Super. Ct. No. CK56581)
LOS ANGELES COUNTY
DEPARTMENT OF CHILDREN AND
FAMILY SERVICES,
Plaintiff and Respondent,
v.
MARIA G., et al.,
Defendants and Appellants.
APPEAL from an order of the Superior Court of Los Angeles County.
Annabelle G. Cortez, Judge. Dismissed and affirmed.
Michelle L. Jarvis, under appointment by the Court of Appeal, for Defendant and
Appellant.
Mark J. Saladino, Office of the County Counsel, Dawyn R. Harrison, Assistant
County Counsel, and William D. Thetford, Principal Deputy County Counsel, for
Plaintiff and Respondent.
Janette Freeman Cochran, under appointment by the Court of Appeal, for
Appellant Minors.
In this dependency action, the juvenile court terminated the parental rights of
Maria G. (“mother”) to her three youngest children, A.G. (age 9), H.G. (age 6), and E.G.
(age 4) (the “children”). The children’s older siblings, A.V. (age 16), N.M. (age 13),
J.M. (age 12), and A.M. (age 10) (the “siblings”), had argued against termination of
mother’s rights based on the sibling relationship exception contained in Welfare and
Institutions Code1 section 366.26, subdivision (c)(1)(B)(v), as had mother herself.
Mother and the siblings separately appeal the juvenile court’s order.
We determine that, pursuant to In re J.T. (2011) 195 Cal.App.4th 707, the siblings
have no standing to appeal the order terminating parental rights. We further conclude
that the juvenile court properly found that mother failed to establish the applicability of
the sibling exception to adoption. We therefore affirm the order.
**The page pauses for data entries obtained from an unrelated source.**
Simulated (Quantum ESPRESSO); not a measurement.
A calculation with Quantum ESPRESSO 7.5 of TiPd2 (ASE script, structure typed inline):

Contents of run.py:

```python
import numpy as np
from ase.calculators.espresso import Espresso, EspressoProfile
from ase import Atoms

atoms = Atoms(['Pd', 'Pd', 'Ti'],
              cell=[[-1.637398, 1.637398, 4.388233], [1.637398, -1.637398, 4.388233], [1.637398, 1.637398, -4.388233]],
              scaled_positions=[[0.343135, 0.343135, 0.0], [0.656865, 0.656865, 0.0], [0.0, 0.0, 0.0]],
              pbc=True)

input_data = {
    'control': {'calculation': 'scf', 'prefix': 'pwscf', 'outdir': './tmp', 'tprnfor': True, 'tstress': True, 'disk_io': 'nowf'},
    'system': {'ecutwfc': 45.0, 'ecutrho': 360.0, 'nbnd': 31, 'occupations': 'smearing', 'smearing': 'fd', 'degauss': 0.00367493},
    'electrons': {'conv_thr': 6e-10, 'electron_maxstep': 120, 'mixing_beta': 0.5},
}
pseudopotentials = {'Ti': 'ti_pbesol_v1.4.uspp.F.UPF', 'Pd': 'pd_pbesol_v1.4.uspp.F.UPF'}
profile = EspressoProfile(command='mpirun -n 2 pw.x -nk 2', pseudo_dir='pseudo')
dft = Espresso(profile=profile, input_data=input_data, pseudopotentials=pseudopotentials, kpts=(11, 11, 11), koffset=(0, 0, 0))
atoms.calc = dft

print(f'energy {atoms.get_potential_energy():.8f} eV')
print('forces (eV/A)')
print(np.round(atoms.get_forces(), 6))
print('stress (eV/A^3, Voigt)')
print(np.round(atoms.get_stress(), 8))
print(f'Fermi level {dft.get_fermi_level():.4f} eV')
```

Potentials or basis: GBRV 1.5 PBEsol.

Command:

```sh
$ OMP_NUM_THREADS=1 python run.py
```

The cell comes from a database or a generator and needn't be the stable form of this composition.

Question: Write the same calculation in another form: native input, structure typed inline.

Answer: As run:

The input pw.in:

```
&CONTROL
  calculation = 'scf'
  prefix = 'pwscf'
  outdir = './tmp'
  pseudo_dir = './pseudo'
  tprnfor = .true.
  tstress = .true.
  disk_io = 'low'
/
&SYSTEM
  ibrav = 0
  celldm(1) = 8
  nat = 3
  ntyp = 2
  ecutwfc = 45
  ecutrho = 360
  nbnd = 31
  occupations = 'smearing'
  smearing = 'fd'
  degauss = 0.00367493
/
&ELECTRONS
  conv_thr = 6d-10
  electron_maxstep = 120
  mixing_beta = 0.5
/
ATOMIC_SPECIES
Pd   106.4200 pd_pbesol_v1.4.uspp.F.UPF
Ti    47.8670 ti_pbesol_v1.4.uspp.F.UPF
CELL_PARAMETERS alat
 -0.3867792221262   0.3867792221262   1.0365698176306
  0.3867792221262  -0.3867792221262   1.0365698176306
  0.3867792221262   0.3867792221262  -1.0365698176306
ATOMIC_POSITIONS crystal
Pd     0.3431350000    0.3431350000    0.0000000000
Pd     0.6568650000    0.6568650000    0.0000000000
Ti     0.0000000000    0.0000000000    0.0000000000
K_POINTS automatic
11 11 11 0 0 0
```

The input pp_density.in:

FACTUAL AND PROCEDURAL BACKGROUND
The Los Angeles Department of Children and Family Services (the Department)
filed an original petition on November 22, 2011, as to all eight of mother’s children, that
is, the minor parties to this appeal and then 15-year old D.V. The sole allegation in the
petition was that mother had a history of substance abuse and used amphetamine and
methamphetamine. The children were detained and originally placed in six separate
foster homes.
The Department filed a first amended petition on January 3, 2012, which alleged,
pursuant to section 300, subdivision (a), that mother and the father of the three youngest
children (“father”) had a history of engaging in violent altercations in the children’s
presence. On prior occasions in 2010, father pulled mother by the hair. He also pushed
mother in the presence of the children. Mother failed to protect the children and allowed
father to reside in the home. The petition also alleged that mother physically abused
A.M. by striking her head with a hair brush. This latter allegation was pled pursuant to
both subdivisions (a) and (j) of section 300. The amended petition alleged, pursuant to
1
Further statutory references are to the Welfare and Institutions Code.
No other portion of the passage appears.